The Chinese/Russian agreements cover eight specific projects, starting with the development of a high speed railway that will connect Moscow and Kazan (Tatarstan Republic), and will be extended to China, connecting the two countries via Kazakhstan. China’s Railway Group has won a contract for $390 million to build the road, with China contributing an initial $5.8 billion toward total estimated costs of $21.4 billion. Eventually, the planners hope to link this project to Russia’s planned high speed railway to Europe.
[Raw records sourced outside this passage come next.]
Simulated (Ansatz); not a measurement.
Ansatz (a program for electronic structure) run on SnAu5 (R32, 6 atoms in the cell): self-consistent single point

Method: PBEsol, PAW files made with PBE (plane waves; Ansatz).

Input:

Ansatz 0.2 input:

Also, China’s Jilii province has offered to build a cross-border high speed railway link between the two countries connecting with Russia’s major Pacific port city, Vladivostok. In addition, the two nations are expanding their energy partnership through a variety of projects. As Oilprice reported in a May 12 article, “the Russian hydropower company RusHydro and China Three Gorges Corp. have signed a deal to cooperate on a 320-megawatt hydroelectric power project in Russia’s Far East…near the border between China and Russia.” As described, this is the largest dam project in China or Russia, already under construction, and is expected to generate 1.6 trillion watts of electrical energy per year, with an estimated cost of around $400 billion.

China has also proposed developing an economic corridor between Russia, Mongolia, and China, a plan likely to include the EAEU member states, the initial step in development of one of the major components of the Silk Road, the Eurasia Economic Corridor, a preferential trade zone stretching across the region.

Several smaller joint project deals were also signed, including establishing a $2 billion agriculture financing fund.


Geopolitics on the Silk Road

Until very recently, it was widely assumed that the US would lead its western allies in a campaign against the Russian/Chinese deal to develop the Silk Road, but events have been reversing with remarkable speed.

With Obama desperately trying to keep the wars in Yemen, Syria, and Iraq from metastasizing across the region, Obama’s Middle East policy is at a crossroads, with none of the big issues likely to be resolved before his term ends. Clearly, the US President wants to concentrate on Asia and reduce the US presence in the Mid-East, a region that has bedeviled every President for more than a generation.


The Deal to Get Out

In the midst of all this, and after more than a two year absence from Russia, Kerry and his entourage requested an immediate urgent meeting with Putin and Lavrov that was granted by the Kremlin.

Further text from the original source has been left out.